Many pundits claim the U.S. is following Japan’s path. The path includes a stagnant economy, massive government debt, and a central bank that must dominate financial markets to keep the economy and financial markets afloat.

There is merit to that opinion. The U.S. government has excessive debt and is increasingly negligent in managing its budget. Also, the nation’s economic growth rate has been trending lower for thirty years, and fiscal dominance is becoming the norm, not the exception.

While we may be on a similar path as Japan, we are not nearly as far along. There are many differences between Japan and the United States worth considering.

All Asset Bubbles Are Not Alike

At the heart of Japan’s current problems were its massive real estate and stock bubbles that popped in 1989.

To appreciate the enormity of their bubbles, consider the following from Ben Carlson’s article The Biggest Asset Bubble In History.

From 1956 to 1986 land prices in Japan increased by 5000% even though consumer prices only doubled in that time.

By 1990 the Japanese real estate market was valued at 4x the value of real estate in the United States, despite being 25x smaller in terms of landmass and having 200 million fewer people.

Tokyo itself was on equal footing with the U.S. in terms of real estate values.

The grounds on the Imperial Palace were estimated to be worth more than the entire real estate value of California or Canada at the market peak.

There were over 20 golf clubs that cost more than $1 million to join.

In 1989 the P/E ratio on the Nikkei was 60x trailing 12-month earnings.

Japan made up 15% of world stock market capitalization in 1980. By 1989 it represented 42% of the global equity markets.

From 1970-1989, Japanese large cap companies were up more than 22% per year. Small caps were up closer to 30% per year. For 20 years!

Stocks went from 29% of Japan’s GDP in 1980 to 151% by 1989.

Japan was trading at a CAPE ratio of nearly 100x which is more than double what the U.S. was trading at during the height of the dot-com bubble.

The aftershock could have been dealt with in many ways, but at its core, it came down to whether to pay a dear price over a short period or draw out the costs over decades. They elected the latter, saving their banks and relying on massive government spending to insulate the economy.

Over the last 25 years, the U.S. dot com and subprime bubbles have popped. While economically costly, the bubbles were minor compared to Japan’s. Accordingly, when they popped, the economic and financial consequences paled compared to Japan’s.

Banking Sector

The real estate and stock bubbles were supported with massive leverage via bank loans. When the asset values plummeted, the debt supporting them was often worthless. The banking system would have collapsed if the banks had written off the bad loans. The government aimed to keep the banking system out of harm’s way. Essentially, the banks didn’t have to recognize the losses. However, the non-performing loans were still on their books, significantly impeding their lending capabilities. 

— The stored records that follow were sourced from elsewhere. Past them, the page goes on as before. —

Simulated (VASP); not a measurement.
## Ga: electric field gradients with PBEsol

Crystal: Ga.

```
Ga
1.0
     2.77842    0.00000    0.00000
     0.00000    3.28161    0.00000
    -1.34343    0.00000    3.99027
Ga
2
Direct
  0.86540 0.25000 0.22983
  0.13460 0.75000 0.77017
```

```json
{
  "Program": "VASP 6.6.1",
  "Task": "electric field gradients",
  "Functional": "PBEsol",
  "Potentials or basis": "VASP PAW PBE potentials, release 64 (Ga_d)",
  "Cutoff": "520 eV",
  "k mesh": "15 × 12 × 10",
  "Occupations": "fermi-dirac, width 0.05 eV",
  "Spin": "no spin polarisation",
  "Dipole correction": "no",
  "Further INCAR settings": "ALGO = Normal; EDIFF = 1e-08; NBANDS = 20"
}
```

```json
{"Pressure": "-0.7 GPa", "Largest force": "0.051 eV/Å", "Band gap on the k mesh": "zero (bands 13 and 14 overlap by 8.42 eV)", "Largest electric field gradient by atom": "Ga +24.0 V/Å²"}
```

Further crippling the banks were the BOJ monetary policies which pinned interest rates at zero and below zero for long periods. The result was a flat yield curve. In addition to having a limited ability to lend, BOJ policies severely reduced the financial incentive to lend. Japan’s private sector economy could not contribute to growth nearly as much as possible if the banking sector were healthy and incentivized to lend.

Conversely, U.S. banks are healthy and well-capitalized. Additionally, the Fed is very in tune with the amount of reserves in the banking system and stands ready to provide more when needed. Reserves are the fodder banks require to make loans.

The graph below compares the net interest margin for Japanese and American banks to show how much more financial incentive to lend versus their Japanese competitors.

Barring a significant financial crisis, there is no reason to expect U.S. banks to be as restricted as Japanese banks have been.

State-Led Capitalism

As noted in the prior sectionJapanese banks have had a minimal ability to lend for much of the last 35 years. As a result of their zombie-like status, the government was heavily obligated to promote economic growth. Accordingly, the government played a much more significant role in managing the economy than is typical in a capitalistic economy.

A key tenant of capitalism states that when the free market sets prices based on the supply and demand for goods and services, it can most efficiently allocate resources to their most productive uses. Commonly, the most productive use of resources benefits economic growth and allows for higher wages and a broad distribution of wealth. Government interference reduces capitalism’s value as capital is often not put to its most productive uses.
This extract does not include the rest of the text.